Dear editor,
I have one main response to Mr. Baird’s letter to the editor (Record, Feb. 26): Don’t scapegoat Highland.
He clearly has a highly subjective political agenda he wants to sell, and is using Highland Secondary as the scapegoat for a deeper-rooted issue he takes with Don McRae and Christy Clark.
If he wishes to speak about his political agenda, what he should have done is written a piece about the failures of the BC Liberal party in their stance on bullying and the (lack of) measures to be taken against it. Him tacking on his label as the managing director of a children’s safety group does not change the real purpose of his message.
His statistics show major issues — Baird stated that his organization has “… received over 500 e-mails and calls from very concerned parents about this situation since Amanda’s death.”
First off, he did not state how many of these emails or calls were from unique parents — for all the reader is aware of, these could be five individuals continuing several hundreds of corresponding e-mails and calls with the organization. Statistics are not immediately fact, and his bias makes this fairly clear.
Secondly, if bullying at Highland is Baird’s true agenda in this piece of writing, why has he not brought it to administrative ears personally?
Although normal protocol would require that any sudden influx of concerned communications should be brought to the attention of the administrators at the school, the principal of Highland was not informed of any of these concerns until the publication of the letter Feb. 26, nor did the PAC hear anything of concerned parents.
As the managing director of Street Smart Kidz Canada, Mr. Baird clearly has the power and influence to change things at Highland — but the fact he chose not to do this suggests that his main issue is not with bullying, but with the politics of the educational system of British Columbia.
The part that puzzles me the most is that he states that the death of Amanda Todd, a 10th grade student in the city of Port Coquitlam, triggered these calls.
Why, if the bullying was such a major issue at Highland previously, did these parents call only after the death of a student in an unrelated district? What did this one highly publicized event have anything to do with issues at external schools?
Shouldn’t the death of Tina Slater, a local student at Highland who passed away in 2011, have triggered these events? Only now in the face of election time does Baird bring up a highly publicized suicide to garner emotional reaction from people in the face of an epidemic that is bullying.
There were many factual inaccuracies that Baird painted of Highland as well — in fact, his depiction of Highland is highly reminiscent of an ’80s movie trope of an underfunded inner city school.

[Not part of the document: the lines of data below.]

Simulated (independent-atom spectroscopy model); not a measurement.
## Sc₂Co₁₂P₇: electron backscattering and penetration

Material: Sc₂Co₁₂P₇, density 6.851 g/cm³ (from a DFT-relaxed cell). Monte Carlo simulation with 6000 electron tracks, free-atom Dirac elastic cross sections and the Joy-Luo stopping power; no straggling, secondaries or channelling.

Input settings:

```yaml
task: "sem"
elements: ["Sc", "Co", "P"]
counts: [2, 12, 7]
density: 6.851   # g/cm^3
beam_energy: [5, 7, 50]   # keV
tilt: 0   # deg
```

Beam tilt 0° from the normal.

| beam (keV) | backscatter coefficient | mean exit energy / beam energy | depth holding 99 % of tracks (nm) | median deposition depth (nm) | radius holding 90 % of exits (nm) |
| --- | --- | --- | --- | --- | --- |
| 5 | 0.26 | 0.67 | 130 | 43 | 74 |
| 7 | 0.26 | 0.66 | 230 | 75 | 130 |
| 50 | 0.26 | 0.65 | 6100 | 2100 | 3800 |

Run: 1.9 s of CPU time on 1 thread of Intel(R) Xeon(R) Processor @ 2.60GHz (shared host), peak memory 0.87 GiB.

As students attending Highland Secondary can confirm, we have yet to witness a set of green stairs where the Grade 11s congregate — the lines dividing these stairs are also far more blurred than Baird suggests they are.
Not to mention, his harsh depiction of punches being thrown or younger students being spat on not only shows that he has never personally seen Highland, but also shows how out of touch he is with the modern picture of bullying in high schools — although extreme cases do depict physical violence being inflicted, most modern-day bullying is far more insidious than “jocks” throwing punches at “losers.”
Baird also offers no real solutions to the issue of the culture of cliques occurring in schools, other than a call to move anti-bullying awareness movements to occur earlier in the year. Does this not suggest that his message is not to end bullying, but to give his organization purpose earlier in the school year?
Is his targeting of Highland a move from Street Smart Kidz Canada looking to expand their message into secondary schools?
Cliquing in schools today is not “mean” or “cool” kids “deciding” the “coolness” of others, but a natural tendency for youth to seek friends who are like-minded or similar — this is obviously still an issue, but can we say that this does not occur in workplaces, or even in communities?
In the case of high schools, this is clearly an issue born of ageism instilled in the system of age-based grade levels. This is not just propagation of a hierarchy — the hierarchy itself is a product of ageism.
Students from a very early age are taught to fear anyone older than themselves, and to hate anyone younger than themselves — how is this not ageism in the truest sense?
Until the educational system re-evaluates the age-based grouping of processing students, this will continue to be an issue in schools.
If the issue of bullying is to be eradicated, it should occur on a deeper level of eradicating discrimination, not just simply taking a political stance.
Pam Choi
Editor’s note: Pam Choi is a student at Highland Secondary School in Comox.